Bluestone also took an academic role in field, publishing the New York Attorney Malpractice Report from 2002-2004.  He started the “New York Attorney Malpractice Blog” in 2004, where he has published more than 4500 entries.

Mr. Bluestone has written 38 scholarly peer-reviewed articles concerning legal malpractice, many in the Outside Counsel column of the New York Law Journal. He has appeared as an Expert witness in multiple legal malpractice litigations.
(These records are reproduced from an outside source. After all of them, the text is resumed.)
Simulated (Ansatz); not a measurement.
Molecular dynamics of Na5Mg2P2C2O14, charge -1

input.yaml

Mr. Bluestone is an adjunct professor of law at St. John’s University College of Law, teaching Legal Malpractice.  Mr. Bluestone has argued legal malpractice cases in the Second Circuit, in the New York State Court of Appeals, each of the four New York Appellate Divisions, in all four of  the U.S. District Courts of New York and in Supreme Courts all over the state.  He has also been admitted pro haec vice in the states of Connecticut, New Jersey and Florida and was formally admitted to the US District Court of Connecticut and to its Bankruptcy Court all for legal malpractice matters. He has been retained by U.S. Trustees in legal malpractice cases from Bankruptcy Courts, and has represented municipalities, insurance companies, hedge funds, communications companies and international manufacturing firms. Mr. Bluestone regularly lectures in CLEs on legal malpractice.

Based upon his professional experience Bluestone was named a Diplomate and was Board Certified by the American Board of Professional Liability Attorneys in 2008 in Legal Malpractice. He remains Board Certified.  He was admitted to The Best Lawyers in America from 2012-2019.  He has been featured in Who’s Who in Law since 1993.

In the last years, Mr. Bluestone has been featured for two particularly noteworthy legal malpractice cases.  The first was a settlement of an $11.9 million dollar default legal malpractice case of Yeo v. Kasowitz, Benson, Torres & Friedman which was reported in the NYLJ on August 15, 2016. Most recently, Mr. Bluestone obtained a rare plaintiff’s verdict in a legal malpractice case on behalf of the City of White Plains v. Joseph Maria, reported in the NYLJ on February 14, 2017. It was the sole legal malpractice jury verdict in the State of New York for 2017.

Bluestone has been at the forefront of the development of legal malpractice principles and has contributed case law decisions, writing and lecturing which have been recognized by his peers.  He is regularly mentioned in academic writing, and his past cases are often cited in current legal malpractice decisions. He is recognized for his ample writings on Judiciary Law § 487, a 850 year old statute deriving from England which relates to attorney deceit.